JVV 0602
Delft, circa 1670
The blue and white dish has a wide, spreading flange and is painted in the centre with Fortune in a water landscape. She stands on a globe in an open shell at sea and holds in her raised right arm a narrow veil as a sail. To her left is a triton with a trident on a sea monster, to her right one with a flag on a large duck. Ships sail in the background. On the left in the background is a castle ruin on an island, on the right a mill among ruins on another island. The scene is framed in a double circle. The border is divided into five segments, separated by an S-shaped bracket with a face and a grove of bushes. The segments are filled with sea creatures.
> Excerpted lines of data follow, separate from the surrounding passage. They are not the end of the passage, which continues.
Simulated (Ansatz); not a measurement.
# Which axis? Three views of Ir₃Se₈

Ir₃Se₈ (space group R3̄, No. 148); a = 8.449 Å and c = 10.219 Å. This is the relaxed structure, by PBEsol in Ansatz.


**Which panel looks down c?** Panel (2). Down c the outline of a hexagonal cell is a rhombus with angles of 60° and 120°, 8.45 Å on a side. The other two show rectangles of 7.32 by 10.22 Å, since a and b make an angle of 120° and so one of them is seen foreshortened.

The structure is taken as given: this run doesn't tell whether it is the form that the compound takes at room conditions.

Dimensions: diameter 39,3 cm / 15.47 in.
Provenance: Christie's London, auction 1-2 December 2015, lot 22, at Guest & Gray, London, April 2010.
Similar examples
Similar specimens are in the Victoria & Albert Museum in London (inv.no. C.195-1923), the Fitzwilliam Museum in Cambridge (inv. no. C.2863-1928), and a private collection (two dishes) in Brussels, Belgium. Another dish is at Aronson in Amsterdam, The Netherlands, a second was sold at Rob Michiels Auctions in Bruges, Belgium.
Explanatory note
This dish belongs to a select group of large dishes with the same segmented decor on the flange featuring sea creatures. Apart from this specimen, six other Fortune dishes are known to have the same arrangement of the decor, but with variations. For instance, there are seven different flanking sea creatures and sea monsters, but in one case they are replaced by ships. The islands in the background are generally a ruin and a mill, once two ruins and once a single mill. Some dishes are also known to feature a landscape or a sea creature instead of Fortune. They have the same segmented flange with sea creatures. The white of the tin glaze, the colour blue used and the style of painting point to one pottery and most probably also to one painter.